August 27, 2013
Market to Brazil - Plant More Soy, Acreage up 4-6%, Maybe More
As Brazilian farmers prepare for their 2013/14 planting season, they have been receiving some good news from both the commodity markets and the currency markets. Soybean prices are rising and the Brazilian currency is weakening, which are both good news for Brazilian soybean farmers. I think this will encourage an even greater expansion of the soybean acreage in Brazil in 2013/14. Therefore, instead of the 3-5% expansion in soybean acreage which had been expected, I am going to increase that to a 4-6% expansion and it could go higher. As a result, the total 2013/14 Brazilian soybean crop is now estimated at 85 to 87 million tons.

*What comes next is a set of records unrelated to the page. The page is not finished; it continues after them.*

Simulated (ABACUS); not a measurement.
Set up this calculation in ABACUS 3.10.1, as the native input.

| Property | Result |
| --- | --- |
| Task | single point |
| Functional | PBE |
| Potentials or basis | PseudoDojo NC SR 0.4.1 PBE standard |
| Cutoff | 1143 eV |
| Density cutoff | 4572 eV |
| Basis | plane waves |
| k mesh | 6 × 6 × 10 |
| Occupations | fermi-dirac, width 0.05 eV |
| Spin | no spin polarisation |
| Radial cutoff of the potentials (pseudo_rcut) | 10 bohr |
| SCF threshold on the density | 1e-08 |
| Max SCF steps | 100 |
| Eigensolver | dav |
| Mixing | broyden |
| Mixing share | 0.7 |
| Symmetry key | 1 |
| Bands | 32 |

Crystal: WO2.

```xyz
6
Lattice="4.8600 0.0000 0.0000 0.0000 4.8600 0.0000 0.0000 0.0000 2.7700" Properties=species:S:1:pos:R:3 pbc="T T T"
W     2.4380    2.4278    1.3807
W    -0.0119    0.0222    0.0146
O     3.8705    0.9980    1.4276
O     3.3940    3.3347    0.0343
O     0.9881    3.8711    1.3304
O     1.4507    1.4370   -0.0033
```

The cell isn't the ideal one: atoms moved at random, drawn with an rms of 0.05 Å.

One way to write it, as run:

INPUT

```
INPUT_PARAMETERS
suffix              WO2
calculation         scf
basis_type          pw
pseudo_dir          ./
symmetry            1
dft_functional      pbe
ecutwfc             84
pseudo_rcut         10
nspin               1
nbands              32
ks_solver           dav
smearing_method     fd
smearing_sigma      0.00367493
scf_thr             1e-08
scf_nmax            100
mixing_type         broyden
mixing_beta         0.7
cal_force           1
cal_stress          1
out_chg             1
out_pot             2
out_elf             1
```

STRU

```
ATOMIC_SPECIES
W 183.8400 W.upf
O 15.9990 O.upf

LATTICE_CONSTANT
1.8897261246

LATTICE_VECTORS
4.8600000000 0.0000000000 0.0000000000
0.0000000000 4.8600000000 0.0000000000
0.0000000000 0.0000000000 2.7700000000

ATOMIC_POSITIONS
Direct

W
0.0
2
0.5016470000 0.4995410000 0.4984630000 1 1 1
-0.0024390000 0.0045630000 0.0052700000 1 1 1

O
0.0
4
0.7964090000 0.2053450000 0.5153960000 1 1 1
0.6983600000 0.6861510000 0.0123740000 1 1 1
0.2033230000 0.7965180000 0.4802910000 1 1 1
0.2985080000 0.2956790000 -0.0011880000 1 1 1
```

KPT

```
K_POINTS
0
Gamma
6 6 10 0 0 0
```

The larger soybean acreage will come from: additional switching from full-season corn in southern Brazil to soybeans, the conversion of degraded pastures to soybean production in central Brazil, and additional land clearing for new soybean production in northeastern Brazil.
Soybean/Corn price ratio in Brazil at 3:1 to 4:1 - For farmers in southern Brazil that can plant either full-season corn or soybeans, the soybean/corn price ratio continues to indicate that they should plant more soybeans and less corn. We need to also remember that the price reference for full-season corn planted in southern Brazil is the March contract and for the safrinha corn, it is the July contract. For soybeans in Brazil, the price reference is the May contract.
While the November/December soybean/corn price ratio at the Chicago Board of Trade is approximately 2.8 to 1 as of last Friday, it is even more favorable in Brazil at 3 to 1 in Parana and up to 4 to 1 in Mato Grosso. The record large safrinha corn crop in Brazil has pushed down prices so much that not even a weaker currency or government purchases of corn at the guaranteed minimum price of R$ 13.00 per sack has been able to pull up prices. In Mato Grosso there is still corn being sold for R$ 10.00 per sack (which is a little less than US$ 2.00 per bushel depending on the currency exchange rate).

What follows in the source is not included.